Jan. 27 (Bloomberg) -- The judge overseeing Detroit’s bankruptcy has rejected a $165 million settlement between the city and the banks that provided the city with interest-rate swaps. This startling development raises fundamental issues about the fairness of the original deals and the quality of the advice Detroit received before, during and after the transactions.

Although bankers typically aren’t responsible for ensuring that their clients get the best deal possible (they usually have no presumed fiduciary duty), securities laws and regulations require that bankers deal with clients fairly. And while fairness must be evaluated on a case-by-case basis, to paraphrase former Supreme Court Justice Potter Stewart’s quip about pornography, we know how to recognize it when we see it.

So, one big unanswered question in this debate is: Where were the regulators? State and local governments are supposed to be protected from Wall Street’s aggressive practices by securities laws and regulations, particularly Rule G-17, issued by the Municipal Securities Rulemaking Board. This rule, known as fair dealing, says that bankers must treat clients fairly and prohibits any “deceptive, dishonest or unfair practice.” That “or” is important.

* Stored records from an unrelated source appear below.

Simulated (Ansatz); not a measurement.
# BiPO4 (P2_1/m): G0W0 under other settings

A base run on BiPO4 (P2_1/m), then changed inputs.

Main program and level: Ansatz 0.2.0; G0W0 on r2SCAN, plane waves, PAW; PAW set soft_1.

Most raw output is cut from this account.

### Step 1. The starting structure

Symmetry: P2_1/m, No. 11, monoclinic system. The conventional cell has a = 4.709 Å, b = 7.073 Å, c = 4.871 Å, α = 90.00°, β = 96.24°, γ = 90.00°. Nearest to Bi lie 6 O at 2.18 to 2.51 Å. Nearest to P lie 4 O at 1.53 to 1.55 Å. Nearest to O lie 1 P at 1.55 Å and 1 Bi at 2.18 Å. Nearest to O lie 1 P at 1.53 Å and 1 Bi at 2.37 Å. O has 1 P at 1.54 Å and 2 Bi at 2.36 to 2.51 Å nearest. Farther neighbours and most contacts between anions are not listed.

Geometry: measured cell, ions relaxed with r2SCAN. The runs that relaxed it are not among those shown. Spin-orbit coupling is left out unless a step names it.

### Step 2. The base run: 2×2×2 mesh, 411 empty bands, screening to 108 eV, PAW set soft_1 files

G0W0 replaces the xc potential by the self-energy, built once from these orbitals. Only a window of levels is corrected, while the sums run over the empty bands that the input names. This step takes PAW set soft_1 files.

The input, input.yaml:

In the last decade, interest-rate swaps were a hot financial product in state and local governments and not-for-profit debt issuance, known as the municipal market. Time was, most municipal issuers would sell plain vanilla fixed-rate debt such as 30-year bonds to finance their projects. But beginning in the 1990s and accelerating in the early 2000s, bankers increasingly persuaded governments to forgo simplicity and adopt a more complex arrangement that promised to create a “synthetic fixed rate” well below the plain vanilla one that would supposedly save governments millions of dollars.

There was a catch, of course. Cities had to enter into a series of transactions to achieve the simple goal of low-cost fixed-rate financing. They had to issue a floating-rate bond, and then they often had to buy bond insurance, purchase other financial products, pay dealers an annual fee for those bonds and then enter into a fine print agreement to “swap” payments of the floating rate to pay the swap provider a fixed rate.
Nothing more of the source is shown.